How To Eat Like A Parisian

No gym membership, lots of butter, and a few simple rules.

How does a culture that adores bread, butter, and chocolate have such slender people? Well, they don't eat like Americans! The United States has developed some terrible eating habits that have put our health and our enjoyment of food in jeopardy! Here's all you need to know about eating comme le Français… Like the French!


The most confusing and difficult thing to adapt to is the change in meal size. I'm not just talking about smaller portions but the order of the meals. The quote goes, "Eat like a queen in the morning, a princess for lunch and a poor girl at night." Breakfast can be something like bread, coffee, a pastry, and fruit or all of the above. Lunch is a much bigger deal than it is in America, and for great reason! You have so much more time to digest your food and increase your energy throughout the day if you eat a nice lunch. Dinner is later in the day where you don't need much to keep you going, and if you don't move around then you fueled up just to lay down and sleep. Doesn't make much sense!


Eating is a social experience. Mealtime means so much more to the French as a community. They aren't running around distracted and alone. When my friend asked for a takeaway coffee the whole establishment looked at her like she was a three headed elephant. You will never see someone in France walking down the street while chewing. You don't take food on the go, you sit and eat... preferably with friends!

from_my_travels_..Photo by Jenny Hamren

The French do not snack. While I personally think snacking is one of the greatest joys in life, it isn't really good for you. Yes they get hungry in-between sometimes and they'll have a piece of fruit or something, but just to hold them over until their next meal. It isn't about consuming food just to eat something. It's about good ingredients and the whole experience!


There's so much less processed foods. When I was grocery shopping in my small French city, I was astonished at its frozen section. There were none of the processed tv style dinners I was so familiar with. There were frozen ingredients, but only a small processed section that held 5-10 items. The culture values quality over quantity. If you're going to eat something make sure it is worthy of being eaten.

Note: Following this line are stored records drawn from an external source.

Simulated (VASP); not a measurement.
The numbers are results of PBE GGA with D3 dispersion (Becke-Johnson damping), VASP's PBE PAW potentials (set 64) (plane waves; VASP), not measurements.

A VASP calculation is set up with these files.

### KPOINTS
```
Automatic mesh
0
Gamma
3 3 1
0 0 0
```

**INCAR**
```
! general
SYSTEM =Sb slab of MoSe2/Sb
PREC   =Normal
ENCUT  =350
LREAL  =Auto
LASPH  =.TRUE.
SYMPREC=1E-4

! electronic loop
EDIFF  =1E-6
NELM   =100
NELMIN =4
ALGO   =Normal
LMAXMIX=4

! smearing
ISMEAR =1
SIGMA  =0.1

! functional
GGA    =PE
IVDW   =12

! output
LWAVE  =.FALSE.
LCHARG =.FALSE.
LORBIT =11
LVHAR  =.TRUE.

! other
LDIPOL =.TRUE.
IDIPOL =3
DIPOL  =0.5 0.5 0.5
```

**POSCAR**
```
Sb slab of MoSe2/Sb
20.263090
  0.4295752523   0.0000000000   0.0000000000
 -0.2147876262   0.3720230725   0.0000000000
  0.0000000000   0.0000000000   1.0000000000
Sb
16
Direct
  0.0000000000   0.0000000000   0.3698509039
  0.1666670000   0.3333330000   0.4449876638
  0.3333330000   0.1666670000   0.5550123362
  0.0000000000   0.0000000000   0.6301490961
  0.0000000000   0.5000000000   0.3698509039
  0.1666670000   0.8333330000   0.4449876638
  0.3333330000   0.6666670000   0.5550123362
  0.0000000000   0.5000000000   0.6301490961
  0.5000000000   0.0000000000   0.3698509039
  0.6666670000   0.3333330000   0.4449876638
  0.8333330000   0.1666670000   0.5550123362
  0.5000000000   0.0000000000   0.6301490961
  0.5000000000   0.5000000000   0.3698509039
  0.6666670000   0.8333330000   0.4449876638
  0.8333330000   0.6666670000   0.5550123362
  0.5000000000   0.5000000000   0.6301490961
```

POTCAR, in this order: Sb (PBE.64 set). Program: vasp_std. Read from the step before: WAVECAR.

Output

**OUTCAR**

My last helpful tip you need to know is that France stops on Sundays. When I was moving in, I arrived from America late Saturday night. There was zero stores open, limited transportation, and my very empty stomach for a very long time. This is due to both government regulations and general French culture. You have to prepare for this and don't expect to eat out or grocery shop that day, not as much in major cities but even then there will be closures.

I was slightly obsessed with grocery shopping in France...Photo by Jenny Hamren

Americans have disconnected from food. So many people eat to live but the secret to the French diet, the French culture, and the French body is that food is worth taking the time to enjoy. Eat food that is flavorful, not fried. Eat food that is fresh, not processed. Eat with your friends or engulfed in your meal, not your phone.